A ‘Revolution’ and a Few Lessons

(July 1943)

From Labor Action, Vol. 7 No. 27, 5 July 1943, p. 4.
Transcribed & marked up by Einde O’ Callaghan for the Encyclopaedia of Trotskyism On-Line (ETOL).

The revolution in Argentina, engineered by former President Castillo’s army officers, is now several weeks old. It followed a Hollywood pattern. Top officers led by General Rawson pulled a coup. No sooner had they ousted Castillo, when Rawson resigned. He could not form a new cabinet. His successor as president is General Pedro Ramirez, who was War Minister in Castillo’s cabinet. A few days after fleeing Buenos Aires, Castillo returned to the capital and resigned his office!

General Ramirez appointed himself president (read: dictator). Yes, he appointed himself head of the state. Just as the masses in Argentina had nothing to do with this “revolution,” they had nothing to do with electing Ramirez to office. As a matter of fact, Argentina has been ruled dictatorially for some years, and during this period has been a German and Italian “sphere of influence.”

Behind the new regime in Argentina stand the reactionary pro-fascist industrialists and big landowners. They stand behind this regime, as they did when Castillo ruled, not only for reasons of foreign policy, but as much because these regimes enable them to rule the economy and exploit the people of Argentina without difficulty.

What the Officers Have Done

What has this new regime accomplished in the short period of its existence? It promised to hold a presidential election on September 5. It has now cancelled indefinitely this election. The new government (read: dictatorship), which had heretofore acknowledged that it was a provisional, i.e., temporary, regime, has issued a decree ending its “provisional” status. It is now the real government!

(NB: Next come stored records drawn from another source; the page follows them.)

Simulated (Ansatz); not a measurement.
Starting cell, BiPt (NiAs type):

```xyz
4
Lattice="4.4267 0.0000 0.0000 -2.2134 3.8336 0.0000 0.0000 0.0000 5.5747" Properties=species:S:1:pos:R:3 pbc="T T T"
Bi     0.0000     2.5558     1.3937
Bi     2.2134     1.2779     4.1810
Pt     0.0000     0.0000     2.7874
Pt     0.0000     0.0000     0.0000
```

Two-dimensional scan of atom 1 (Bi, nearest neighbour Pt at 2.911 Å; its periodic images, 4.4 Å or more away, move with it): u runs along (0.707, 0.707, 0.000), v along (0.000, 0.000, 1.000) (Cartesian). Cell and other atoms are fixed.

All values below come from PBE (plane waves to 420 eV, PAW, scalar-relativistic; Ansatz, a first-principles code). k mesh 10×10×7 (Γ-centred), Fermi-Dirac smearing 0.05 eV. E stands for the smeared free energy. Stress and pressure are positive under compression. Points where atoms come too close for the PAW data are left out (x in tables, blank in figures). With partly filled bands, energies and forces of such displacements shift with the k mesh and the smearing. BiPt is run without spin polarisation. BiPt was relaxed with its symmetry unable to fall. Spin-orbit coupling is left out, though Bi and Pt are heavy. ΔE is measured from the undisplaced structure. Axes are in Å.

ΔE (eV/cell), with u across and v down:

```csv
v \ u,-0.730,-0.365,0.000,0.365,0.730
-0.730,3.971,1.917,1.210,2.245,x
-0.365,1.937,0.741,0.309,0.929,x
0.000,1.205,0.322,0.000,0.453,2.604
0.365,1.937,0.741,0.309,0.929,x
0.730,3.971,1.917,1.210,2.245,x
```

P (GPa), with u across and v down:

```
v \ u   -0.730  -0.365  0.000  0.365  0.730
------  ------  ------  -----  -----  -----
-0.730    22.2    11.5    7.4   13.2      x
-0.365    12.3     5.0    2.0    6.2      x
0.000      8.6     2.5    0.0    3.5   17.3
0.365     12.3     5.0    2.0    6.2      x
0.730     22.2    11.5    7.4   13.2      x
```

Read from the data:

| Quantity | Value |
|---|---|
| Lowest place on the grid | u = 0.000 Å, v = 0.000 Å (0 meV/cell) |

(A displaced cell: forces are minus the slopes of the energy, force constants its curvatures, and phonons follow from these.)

What else has it accomplished? Well, the new state power appointed a fascist by the name of General Basilic Pertine as mayor of cosmopolitan Buenos Aires. Appointed, mind you, not elected. This fascist is one of the directors in a half dozen German firms which have been blacklisted by the U.S. State Department. He is the leader of the pro-Nazi elements in the army. Fascist papers continue to be published and distributed freely. Democratic papers and working class periodicals of every variety are suppressed. The new regime is now reaching out to take over and control the leading radio chains.

But what did the U.S. State Department do about this new regime set up by a group of fascist and semi-fascist army officers? Why, it immediately recognized the new government and thereby gave it an official status. And that’s not strange. The State Department, in charge of carrying out American foreign policy, finds itself traditionally at home with reactionaries the world over. Remember how quickly it recognized the fascist dictatorships of Mussolini, Hitler and Franco? What the State Department fears most are the people and action of the masses who might assert their economic and political rights against all reaction.

State Department, Past and Present

This Argentine revolt and the quick recognition of the new dictatorial government by the State Department brings to memory the manner in which the State Department acted on the question of recognizing the workers and peasants government of Russia after the masses overthrew the Czar. For more than fifteen years, the United States refused to recognize the new government, which represented the overwhelming majority of the people and their desires.

The State Department would have nothing to do with the governrnent of Lenin and Trotsky because it was an anti-capitalist regime. It wasn’t in a great hurry then. On the other hand, it joined the reactionary world chorus against the new, young and weak government, Moreover, the Wilson Administration also joined the interventionist forces and sent American troops to occupy Russia in an attempt to overthrow a government set up by its people.

Yes, Russia was finally recognized by the Roosevelt Administration. But it was Stalin’s Russia which was recognized not the Russia of Lenin and Trotsky. It was the regime of the new bureaucracy that as acceptable to American capitalism, not the regime of the workers and peasants.

So it is not really strange that the State Department recognized the Argentine officers’ regime immediately after it had seized the reins of government. That the people had nothing to say about it did not matter. That the people did not elect General Ramirez as president, also did not matter. So long as it is not a regime of the masses, a regime of the workers and peasants of Argentina. If it were government of the majority, the State Department would take more than enough time to consider such recognition – if it ever would recognize a workers’ government.